Recently, there has been considerable attention focused on the flight of capital from our markets to competing markets overseas – including London, Dubai and Hong Kong.
The fact that only two of the top 20 global Initial Public Offerings (IPOs) went public in the United States last year, compared with nine in 2000 and 12 in 2001, reflects an aversion of our public markets by corporations around the world.
If companies are not marching off to London, they are attempting to avoid the scrutiny faced by public companies through delisting — or transferring ownership to the ever-popular private equity industry. According to a recent study, approximately 200 companies petitioned to delist their stock from the U.S. exchanges in 2003 and in 2004 – compared to just 67 companies in 2002.
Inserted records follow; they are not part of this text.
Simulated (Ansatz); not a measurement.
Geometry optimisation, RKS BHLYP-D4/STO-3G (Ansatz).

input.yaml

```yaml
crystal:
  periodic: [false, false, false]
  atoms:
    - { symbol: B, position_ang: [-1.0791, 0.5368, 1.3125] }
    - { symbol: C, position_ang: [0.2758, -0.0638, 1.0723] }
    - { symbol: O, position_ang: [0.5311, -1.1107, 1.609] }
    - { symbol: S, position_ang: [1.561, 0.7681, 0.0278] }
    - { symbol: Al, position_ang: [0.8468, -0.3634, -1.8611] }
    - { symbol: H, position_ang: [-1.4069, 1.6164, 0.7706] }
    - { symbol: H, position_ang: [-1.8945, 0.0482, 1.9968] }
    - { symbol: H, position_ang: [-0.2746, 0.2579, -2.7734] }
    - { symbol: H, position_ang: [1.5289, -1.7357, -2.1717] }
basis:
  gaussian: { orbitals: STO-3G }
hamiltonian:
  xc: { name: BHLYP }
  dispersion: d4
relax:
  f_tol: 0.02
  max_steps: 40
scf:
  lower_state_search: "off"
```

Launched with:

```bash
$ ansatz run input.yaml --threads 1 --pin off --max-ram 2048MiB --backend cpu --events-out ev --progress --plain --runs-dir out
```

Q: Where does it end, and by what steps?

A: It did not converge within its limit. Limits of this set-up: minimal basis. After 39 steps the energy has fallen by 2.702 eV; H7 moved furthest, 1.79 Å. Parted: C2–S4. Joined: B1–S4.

The three major studies on U.S. competitiveness released in the past year-focus considerable attention on two major hindrances afflicting our public companies.
The first being the regulatory environment within the United States – most notably Sarbanes-Oxley – and the burdensome requirements it places on such companies.
Former Chairman of the Federal Reserve – Alan Greenspan – noted that most of Sarbanes-Oxley is, “a cost-creator with no benefit, I’m aware of. Regulatory and statutory changes need to be made as well, if we’re going to move forward. I hope it happens before the whole financial system walks off to London.”
The recent studies reference the current problems found in our legal system, as well. Specifically they note the costs, inefficiencies, and uncertainties associated with securities class action lawsuits.